WC should supplement lack of snow days by implementing mental health days

By Lexi Meola

Elm Staff Writer

This spring 2021 semester, Washington College has closed campus three times because of snow and ice. Although classes are virtual, some students believe they should be cancelled when campus is closed. 

Enforcing virtual snow days is impractical due to the way it will force professors to rewrite their syllabi.  It would be better to implement mental health days throughout the semester to help take some of the stress caused by heavy workloads off of students. Professors can do this by allocating one or two days a semester as “mental health days” — holding themselves accountable by writing these breaks into their syllabi.

Licensed psychologist Dr. Ashley Hampton told Healthline, “If you feel overwhelmed, stressed, have trouble focusing or concentrating on work or at home, or are more irritable, then you may want to consider taking a mental health day.” 

In an online poll answered by 15 WC students and administered via GroupMe, 12 said there should be virtual snow days while three disagreed.

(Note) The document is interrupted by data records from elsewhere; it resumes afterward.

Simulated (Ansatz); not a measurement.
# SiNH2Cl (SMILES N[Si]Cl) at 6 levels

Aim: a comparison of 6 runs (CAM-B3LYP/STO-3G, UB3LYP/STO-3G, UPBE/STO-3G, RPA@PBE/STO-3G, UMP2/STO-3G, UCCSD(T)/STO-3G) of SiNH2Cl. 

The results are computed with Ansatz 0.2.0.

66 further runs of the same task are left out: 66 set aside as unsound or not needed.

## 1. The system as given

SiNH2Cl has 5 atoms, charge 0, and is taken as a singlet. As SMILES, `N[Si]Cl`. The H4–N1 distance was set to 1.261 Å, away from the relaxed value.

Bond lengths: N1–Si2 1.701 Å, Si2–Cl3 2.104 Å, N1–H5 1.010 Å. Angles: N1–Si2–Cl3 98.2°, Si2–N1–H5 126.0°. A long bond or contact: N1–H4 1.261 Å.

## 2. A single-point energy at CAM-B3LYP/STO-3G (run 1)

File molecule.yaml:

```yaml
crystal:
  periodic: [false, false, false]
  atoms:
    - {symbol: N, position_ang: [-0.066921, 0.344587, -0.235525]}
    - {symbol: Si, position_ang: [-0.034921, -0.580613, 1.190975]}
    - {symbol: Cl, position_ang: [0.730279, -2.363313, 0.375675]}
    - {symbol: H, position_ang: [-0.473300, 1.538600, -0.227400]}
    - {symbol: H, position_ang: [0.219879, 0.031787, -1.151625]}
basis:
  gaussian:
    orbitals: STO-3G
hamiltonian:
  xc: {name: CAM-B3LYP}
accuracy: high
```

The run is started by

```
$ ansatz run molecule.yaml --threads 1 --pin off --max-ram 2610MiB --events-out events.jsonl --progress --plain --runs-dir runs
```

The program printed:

The poll results indicated that some students are in favor of virtual snow days.

Being on Zoom for hours a day is not healthy for anyone — Psychiatric Times acknowledges Zoom fatigue as “widely prevalent” and “intense.” Some WC students expressed how desperate they are for a break from the stress of constant online meetings, classes, and homework.

Senior Will Reid said that he could use a virtual snow day to take a break from technology, catch up on work, and relax without having to worry about missing a Zoom call. He believes that cancelling virtual classes in accordance with closing campus could positively impact the mental health of WC students.

“I absolutely think snow days give a good mental health break for students,” Reid said. “I think that it gives us a day to relax and just have fun. My mood is affected by the weather, as are others’ [moods]. So, when I see snow, I want to get something warm to drink and cuddle up with a good book. I can’t do that if I have classes from 9 a.m.–5 p.m.”

Junior Maggie Poppiti also believes that virtual snow days could be beneficial for students.

“I do believe that every once in a while, like during the winter season if there’s a snow day on a Friday or a Monday that we should have a snow day,” she said. “It’s nice to have time where we do not have to focus on our work or time when we can catch up on work if we are behind.”

Other students questioned the worth of having to postpone lessons that could have proceeded as usual, subsequently causing students to fall behind in their classes.

 “There is no point in losing a day and having to play catch-up if all we are doing is sitting on our laptops. It would be a waste of a day and more stress would be put on the student and professor,” junior Meagan Jenkins said.

Sophomore Julia Totis agrees with Jenkins’s sentiment. 

“With snow days, it would be nice to have a break, but it would cause more work and stress in the long run. We are still able to learn so I feel like it would be a waste of time,” she said.

“I think we shouldn’t wait for snow days to give students a mental health day,” Jenkins said. “Those should be scheduled into the professor’s syllabi. Students should have a mental health day scheduled in each class at least once a month, maybe twice. If we only use snow days as a mental health day, then how would students have one in the warmer months?” 

I believe this is a good compromise. WC faculty should work on having mental health days built into every semester — whether that be through individual professors in their syllabi, or through the official school schedule.